Example sflow_summary.log:

Sflow Summary
=============
Workflow : quickstart_dag
Status : COMPLETED
Started : 2026-05-22T12:31:32+08:00
Ended : 2026-05-22T12:31:41+08:00
Duration : 9.017s
Output : /workspace/sflow_output/quickstart_dag-20260522-123132-1ba51e
Tasks : 6
Summary : /workspace/sflow_output/quickstart_dag-20260522-123132-1ba51e/sflow_summary.log
Counts : COMPLETED=6

Runtime
-------
sflow executable:
version : 0.2.2.dev7+g0858dce39.d20260522
bin : /workspace/.venv/bin/sflow
python : /workspace/.venv/bin/python
package : /workspace/.venv/lib/python3.12/site-packages/sflow
install : direct-url
source : https://github.com/NVIDIA/nv-sflow.git@develop

Task Duration Chart
-------------------
prepare_data |###...........................| 1.002s COMPLETED
preprocess |.......####...................| 1.002s COMPLETED
train |..............####............| 1.001s COMPLETED
evaluate_on_dataset1 |.....................#####....| 1.004s COMPLETED
evaluate_on_dataset2 |.....................#####....| 1.003s COMPLETED
export_model |............................##| 0.002s COMPLETED

Timeline
--------
Time Elapsed Task Event Summary
-------- -------- -------------------- --------- -------------------------------
12:31:33 +01.001s prepare_data SUBMITTED attempt=1
12:31:34 +02.003s prepare_data COMPLETED exit=0
12:31:37 +05.007s train SUBMITTED attempt=1
12:31:38 +06.008s train COMPLETED exit=0
12:31:41 +09.017s export_model COMPLETED exit=0

Command Logs
------------
bash: /workspace/sflow_output/quickstart_dag-20260522-123132-1ba51e/bash_cmds.log

Dependencies
------------
START -> prepare_data
prepare_data -> preprocess
preprocess -> train
train -> evaluate_on_dataset1
train -> evaluate_on_dataset2
evaluate_on_dataset1, evaluate_on_dataset2 -> export_model

Command logs

Command logs record launch commands without mixing in task stdout/stderr. They are grouped by command family and written only when matching commands are executed:

  • slurm_cmds.log for salloc, srun, scontrol, scancel, and sbatch
  • bash_cmds.log for bash / sh
  • docker_cmds.log for Docker commands
  • ssh_cmds.log for SSH commands
  • python_cmds.log for Python commands
  • backend_cmds.log for other backend commands

Each entry includes a timestamp, command family, task name when applicable, whether it used a shell, and the formatted command. Use these logs to reproduce launch commands or verify generated Slurm/container flags without scanning full task logs.

Built-in env vars

These are always available inside task scripts:

  • SFLOW_WORKSPACE_DIR: workspace root
  • SFLOW_OUTPUT_DIR: output root (default: <workspace>/sflow_output)
  • SFLOW_WORKFLOW_OUTPUT_DIR: per-run root (where sflow.log lives)
  • SFLOW_TASK_OUTPUT_DIR: per-task dir (where <task>.log lives)

Example pattern:

workflow:
name: wf
tasks:
- name: write_files
script:
- echo "hello" > ${SFLOW_WORKFLOW_OUTPUT_DIR}/hello.txt
- echo "task" > ${SFLOW_TASK_OUTPUT_DIR}/task.txt

task.outputs: parse metrics from task logs (MVP)

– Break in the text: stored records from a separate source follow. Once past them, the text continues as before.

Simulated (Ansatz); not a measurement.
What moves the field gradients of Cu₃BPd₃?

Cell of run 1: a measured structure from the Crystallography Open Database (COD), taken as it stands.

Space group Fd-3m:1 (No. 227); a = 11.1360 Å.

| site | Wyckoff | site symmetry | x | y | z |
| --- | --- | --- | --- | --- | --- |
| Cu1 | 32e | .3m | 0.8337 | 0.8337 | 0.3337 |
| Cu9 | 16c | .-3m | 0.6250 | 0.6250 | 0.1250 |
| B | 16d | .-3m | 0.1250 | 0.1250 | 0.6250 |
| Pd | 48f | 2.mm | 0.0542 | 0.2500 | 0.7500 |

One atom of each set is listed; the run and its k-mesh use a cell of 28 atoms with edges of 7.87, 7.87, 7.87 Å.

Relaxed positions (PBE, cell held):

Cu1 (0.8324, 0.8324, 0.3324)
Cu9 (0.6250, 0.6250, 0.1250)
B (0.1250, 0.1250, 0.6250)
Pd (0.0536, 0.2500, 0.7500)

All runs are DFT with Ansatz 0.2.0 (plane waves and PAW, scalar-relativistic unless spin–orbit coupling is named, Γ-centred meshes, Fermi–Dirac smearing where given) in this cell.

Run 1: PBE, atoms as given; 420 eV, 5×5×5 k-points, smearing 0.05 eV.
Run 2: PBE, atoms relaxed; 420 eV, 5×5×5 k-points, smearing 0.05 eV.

In v0.1, task.outputs is supported as a best-effort “metrics extraction” mechanism:

  • You declare one or more parse-style patterns
  • After a task completes successfully, sflow scans the task log and extracts named fields
  • The parsed outputs are written to ${SFLOW_TASK_OUTPUT_DIR}/outputs.json

Example: extract TTFT and throughput

workflow:
name: wf
tasks:
- name: benchmark
script:
- echo "TTFT: 42.5 ms"
- echo "tok/s: 123.0"
outputs:
- pattern: "TTFT: {ttft:f} ms"
- pattern: "tok/s: {tps:f}"

Result file:

  • ${SFLOW_TASK_OUTPUT_DIR}/outputs.json

It looks like:

{
"task": "benchmark",
"specs": [
{ "pattern": "TTFT: {ttft:f} ms", "source": "stdout" },
{ "pattern": "tok/s: {tps:f}", "source": "stdout" }
],
"outputs": {
"ttft": 42.5,
"tps": 123.0
}
}

Semantics (current MVP behavior)

  • Where it parses from: the merged task log file (${SFLOW_TASK_OUTPUT_DIR}/${task}.log)
  • When it runs: only after the task finishes with exit code 0
  • Multiple matches: if the same key appears multiple times, you get a list; otherwise a scalar
  • Failure behavior: missing log / parse errors return {} (best-effort; workflow does not fail)

Common gotchas (worth knowing)

  • Parallel tasks writing the same file: if two tasks run in parallel and both write to the same path under ${SFLOW_WORKFLOW_OUTPUT_DIR} (e.g. metrics.txt), you'll have a race/overwrite. Prefer either:
    • write per-task files under ${SFLOW_TASK_OUTPUT_DIR}, or
    • give each task a unique filename under ${SFLOW_WORKFLOW_OUTPUT_DIR}.